59: The Voice from Beyond

59: The Voice from Beyond

From Chicken Soup for the Soul: Grieving and Recovery

The Voice from Beyond

A memory is what is left when something happens and does not completely unhappen.

~Edward de Bono

We have a dead man on our answering machine. I don’t mean to say that I hear dead people. At least, not all dead people. Just one, and his message is pretty bland.

This past winter, an ailing friend of the family, Skip, abruptly went into a long-term care facility. He called to let us know what was going on, but got our answering machine. We heard Skip’s message and visited him the next day. He died that night.

No one had erased Skip’s message by the time he died and afterwards, my father-in-law didn’t have the heart to. The message on our answering machine might have been the last recorded moment of Skip’s life, my father-in-law reasoned. Erasing it would, in some way, be like erasing Skip from this planet.

So Skip has stayed on our machine for months. It’s a bit weird checking the answering machine because I always have to press the skip button on the first message. In other words, I have to skip Skip.

Thanks to modern technology, we now can have recorded mementos of our loved ones long after they die. But it can be hard to draw a distinction between the sacred and the inane when dealing with the dead. It’s sort of like a 21st century version of cleaning out a parent’s house after a funeral. Unless you want to inherit a houseful of stuff you don’t need, you have to make some choices.
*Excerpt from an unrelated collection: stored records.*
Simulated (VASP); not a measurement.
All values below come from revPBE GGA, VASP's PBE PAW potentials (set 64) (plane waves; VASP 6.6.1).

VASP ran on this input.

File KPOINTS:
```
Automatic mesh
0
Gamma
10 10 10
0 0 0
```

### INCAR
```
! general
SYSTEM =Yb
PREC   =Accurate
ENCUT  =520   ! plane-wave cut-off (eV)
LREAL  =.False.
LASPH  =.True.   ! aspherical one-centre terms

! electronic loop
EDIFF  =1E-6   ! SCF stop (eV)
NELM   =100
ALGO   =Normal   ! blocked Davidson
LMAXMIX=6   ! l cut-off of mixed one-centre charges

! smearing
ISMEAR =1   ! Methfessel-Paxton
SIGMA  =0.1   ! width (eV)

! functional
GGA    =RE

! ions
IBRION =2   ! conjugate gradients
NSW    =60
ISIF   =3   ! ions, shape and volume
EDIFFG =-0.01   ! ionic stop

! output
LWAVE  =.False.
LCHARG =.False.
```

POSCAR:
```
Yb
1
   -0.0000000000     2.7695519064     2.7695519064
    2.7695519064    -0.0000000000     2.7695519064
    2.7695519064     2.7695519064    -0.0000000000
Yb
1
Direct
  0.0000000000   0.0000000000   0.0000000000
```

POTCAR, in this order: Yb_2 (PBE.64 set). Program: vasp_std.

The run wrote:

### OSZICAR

The same should hold true with a recorded image or audio record. A touching birthday party or a poignant last few words can be irreplaceable.

But this message from Skip just isn’t that special. All he says is that he’s not doing well and to call him. If anything, it’s a bit depressing. I wish instead that we had an earlier message from him, maybe saying he just won the lottery or that he felt great after taking a hike.

In the back of my mind, I also worry that we might be holding Skip back by holding onto him. I remember hearing a theory that the spirits of the deceased can’t rest if we don’t let them go. My town threw a wonderful memorial for Skip at the theater where he worked, one sure to have given him a sense of closure. Wouldn’t it be awful if he were ready to ascend to the next plane of existence, only to be held up every time we checked our answering machine?

I figured fate would’ve taken care of the message by now—the first power outage would be God’s way of releasing Skip from our machine. But though we did have a couple of power line-destroying storms this winter, each time the power came back Skip’s message was still there.

So now we have to wait for the inevitable accident. Some day someone is going to slip up and press the erase button on the wrong message. Whoever does it will feel terrible, but it’ll probably be for the best.

Of course I’ve thought about accidentally on-purpose erasing the message myself, but if I follow my father-in-law’s reasoning that would essentially make me a murderer.

So my only hope lies in my eight-month-old daughter. She loves the telephone and already has shown a healthy inclination towards destroying the house. It only seems a matter of time before she gets her hands on the answering machine.

Until then, I’ll just keep on skipping Skip and pray that he’s resting in peace.